State parties bring smack down

Get ready, Mississippi, because a new era of state politics has dawned. We haven’t seen anything like this here before – two organized state party machines going after each other full-tilt, with big business fully behind one and wealthy trial lawyers and national news media behind the other.

News is breaking statewide today that State Auditor Phil Bryant, the GOP candidate for lieutenant governor, is demanding the return to the state of $14 million in legal fees from the state’s settlement with MCI-WorldCom. Democratic Attorney General Jim Hood directed these legal fees to two law firms, one of which is run by his buddy and top campaign contributor, Joey Langston. Hood has previously caught flak for his pal getting millions from the state for what appeared to be light legal work.

But there’s a new twist. Bryant in recent days sent a letter to Hood, asking Hood, whose office provides legal representation to state agencies, for legal representation in going after the $14 million in fees. This apparently resulted in Langston contacting media in short order about the issue.
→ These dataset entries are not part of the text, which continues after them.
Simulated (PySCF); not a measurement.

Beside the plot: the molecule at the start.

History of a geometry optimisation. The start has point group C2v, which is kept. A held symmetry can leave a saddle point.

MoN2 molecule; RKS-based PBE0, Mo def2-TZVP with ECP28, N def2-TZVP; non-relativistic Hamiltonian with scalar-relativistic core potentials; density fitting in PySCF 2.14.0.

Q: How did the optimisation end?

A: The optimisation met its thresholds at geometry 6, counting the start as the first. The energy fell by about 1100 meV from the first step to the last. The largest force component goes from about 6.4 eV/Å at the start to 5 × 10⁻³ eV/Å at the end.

The question arises as to whether Hood tipped his buddy off that his client, the State Auditors Office, was seriously going after the money. This would, at the least, raise questions about whether Hood observed attorney-client privilege.

This could be a nuclear issue during a campaign year and could, by proxy, hurt Democrats up and down ticket from Hood, including gubernatorial candidate John Arthur Eaves Jr. and lieutenant governor-candidate Jamie Franks Jr. Both are part of the elite corps of super-successful Mississippi trial lawyers to which Langston belongs. This trial lawyer corps remains the Democrats’ main source of campaign funding. The corps has suffered serious blows from the state GOP’s successful push for tort reform, or, as Republicans like to call it, “an end to lawsuit abuse” which has been a centerpiece of Republican Gov. Haley Barbour’s campaign for re-election.